Russia planning humanitarian food supplies to Cuba: Deputy PM
The Russian Deputy PM says Russia is working on organizing food supplies for Cuba.
Russia is working on organizing humanitarian food supplies to Cuba, Russian Deputy Prime Minister Viktoria Abramchenko told Sputnik.
At the end of October 2022, Russian Agriculture Minister Dmitry Patrushev confirmed that Russia was ready to supply up to 500,000 tonnes of grain to the world's struggling nations at no cost in the next four months.
"Of course, we are working on it," Abramchenko told Sputnik when asked about the grain supplies.
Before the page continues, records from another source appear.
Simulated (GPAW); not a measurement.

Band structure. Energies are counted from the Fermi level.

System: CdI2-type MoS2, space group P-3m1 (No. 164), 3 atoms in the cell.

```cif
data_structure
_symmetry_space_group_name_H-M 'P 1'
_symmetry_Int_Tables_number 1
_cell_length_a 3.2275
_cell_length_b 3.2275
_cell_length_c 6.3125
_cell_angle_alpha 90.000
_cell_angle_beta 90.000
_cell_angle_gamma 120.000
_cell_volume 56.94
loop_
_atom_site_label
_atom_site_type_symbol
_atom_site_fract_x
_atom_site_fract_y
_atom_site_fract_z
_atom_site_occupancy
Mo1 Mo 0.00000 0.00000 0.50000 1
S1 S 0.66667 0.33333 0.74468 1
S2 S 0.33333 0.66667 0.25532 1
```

"These can be humanitarian food supplies financed from the reserve fund, there are also commercial supplies, lending to the poorest countries so that they can afford to buy Russian food. The latest example is work on organizing food supplies to Cuba, and this, again, is a humanitarian mission," she indicated.
In late November, Cuban President Miguel Diaz-Canel welcomed Russia's independent foreign policy, including the federation's efforts to create a multipolar world, during a meeting with Russian President Vladimir Putin in Moscow.
Diaz-Canel underlined how the United States was a common opposing force to his country and Putin's, condemning unilateral sanctions, which the Caribbean island nation has been bearing the brunt of for the past six decades.
It is noteworthy that Cuba has been under US sanctions for 60 years. After a four-year relaxation during the presidency of Barack Obama, relations deteriorated under his successor Trump, who reinforced sanctions.
Despite election promises, US President Joe Biden has not reversed the measures, in fact hardening his speech following US-backed anti-government riots on the Caribbean island nation in July 2021.
Washington has kept Havana on its so-called list of countries deemed "sponsors of terrorism" and recently added it to another of countries "undermining religious freedom."